Approvals climbed from 55,785 in December to 65,184 in January and increased by 13% on January 2012 which e.surv said was driven by high LTV borrowers and first-time buyers.
Richard Sexton, business development director of e.surv chartered surveyors, said: “These are the most encouraging signs for the mortgage market since the financial crisis.
“After an inauspicious start last autumn Funding for Lending has come good, flooding lenders’ balance sheets with cheaper funds which has encouraged them to reduce mortgage rates to record lows and roll out a much wider range of mortgages for high loan-to-value borrowers.”
Lending to borrowers with a deposit of less than 15% increased by 30% between December and January reflecting a significant improvement in the availability and affordability of first-time buyer loans.One in eight of all house purchase loans in January went to high LTV borrowers.
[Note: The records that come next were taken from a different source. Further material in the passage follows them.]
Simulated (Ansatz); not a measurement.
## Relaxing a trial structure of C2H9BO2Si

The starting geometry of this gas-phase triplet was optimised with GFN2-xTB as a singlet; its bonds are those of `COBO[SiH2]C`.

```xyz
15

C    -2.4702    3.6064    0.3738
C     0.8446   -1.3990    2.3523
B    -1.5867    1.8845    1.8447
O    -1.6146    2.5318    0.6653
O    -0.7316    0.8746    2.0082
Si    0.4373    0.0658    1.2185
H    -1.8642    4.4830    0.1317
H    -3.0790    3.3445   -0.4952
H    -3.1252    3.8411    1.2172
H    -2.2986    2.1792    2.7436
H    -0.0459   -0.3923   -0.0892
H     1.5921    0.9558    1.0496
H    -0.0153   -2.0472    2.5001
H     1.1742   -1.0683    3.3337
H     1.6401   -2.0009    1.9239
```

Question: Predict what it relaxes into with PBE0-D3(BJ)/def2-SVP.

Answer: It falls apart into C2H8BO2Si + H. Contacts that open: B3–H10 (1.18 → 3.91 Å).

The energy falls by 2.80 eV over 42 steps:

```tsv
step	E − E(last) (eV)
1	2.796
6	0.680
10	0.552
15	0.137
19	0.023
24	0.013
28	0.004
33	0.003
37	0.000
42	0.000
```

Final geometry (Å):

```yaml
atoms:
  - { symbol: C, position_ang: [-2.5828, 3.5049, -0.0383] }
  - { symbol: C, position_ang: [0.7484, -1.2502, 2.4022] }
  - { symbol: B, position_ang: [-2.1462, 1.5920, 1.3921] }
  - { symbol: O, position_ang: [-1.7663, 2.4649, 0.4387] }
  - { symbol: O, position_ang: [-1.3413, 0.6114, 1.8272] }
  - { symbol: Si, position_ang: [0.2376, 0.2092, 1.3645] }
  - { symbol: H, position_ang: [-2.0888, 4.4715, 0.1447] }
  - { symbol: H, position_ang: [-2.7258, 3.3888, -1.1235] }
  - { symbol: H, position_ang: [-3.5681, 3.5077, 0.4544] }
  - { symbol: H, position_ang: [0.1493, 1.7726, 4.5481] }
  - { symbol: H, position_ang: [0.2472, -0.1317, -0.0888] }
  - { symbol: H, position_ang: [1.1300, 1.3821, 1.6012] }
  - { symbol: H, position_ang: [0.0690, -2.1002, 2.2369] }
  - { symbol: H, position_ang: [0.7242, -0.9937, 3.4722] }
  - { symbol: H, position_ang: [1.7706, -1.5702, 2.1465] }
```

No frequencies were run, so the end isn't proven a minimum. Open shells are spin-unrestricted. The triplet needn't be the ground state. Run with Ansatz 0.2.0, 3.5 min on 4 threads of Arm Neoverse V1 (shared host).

This was the highest proportion since February last year when first-time buyer numbers were artificially due to the rush to beat the stamp duty deadline.
There were 7,758 loans to borrowers with a deposit of 15% or lower in January, the highest number since February 2008.
Lending to high LTV borrowers has been on a broadly upward trajectory since 2011 whereby throughout 2011, there was an average of just 4,808 high LTV loans per month. In 2012 that increased 13% to 5,325.
And January saw an even greater rise of 30%, suggesting this year will see further improvements in conditions for first-time buyers.
Over the winter a number of major lenders launched their cheapest ever fixed rate mortgages which quashed mortgage rates on 2-year fixed deals down from 4.44% to 3.92%.
The cheaper funds delivered to lenders by the Funding for Lending Scheme was the root cause of the improvement in lending conditions. Since the launch of the initiative lenders have introduced more than 300 new house purchase mortgages.
Sexton said the hope now is that January isn’t just a "flash in the pan".
He said: “Borrower finances are better and the Eurozone crisis lies dormant which all bodes well for the rest of the year. Lenders are more confident and have been emboldened by Funding for Lending and by the relaxation of the speed at which they have to construct capital buffers.”
Sexton added: “Much will hinge on the economy. If it slides into a triple dip recession lots of the confidence which has been built up over the last few months will evaporate and the recovery will go up in smoke.
“There are also concerns over the government’s plan to electrify the ring fence between retail and investment banking. The voltage from this could shock lenders into focusing their efforts on restructuring their businesses, rather than on where it is needed: on new lending.”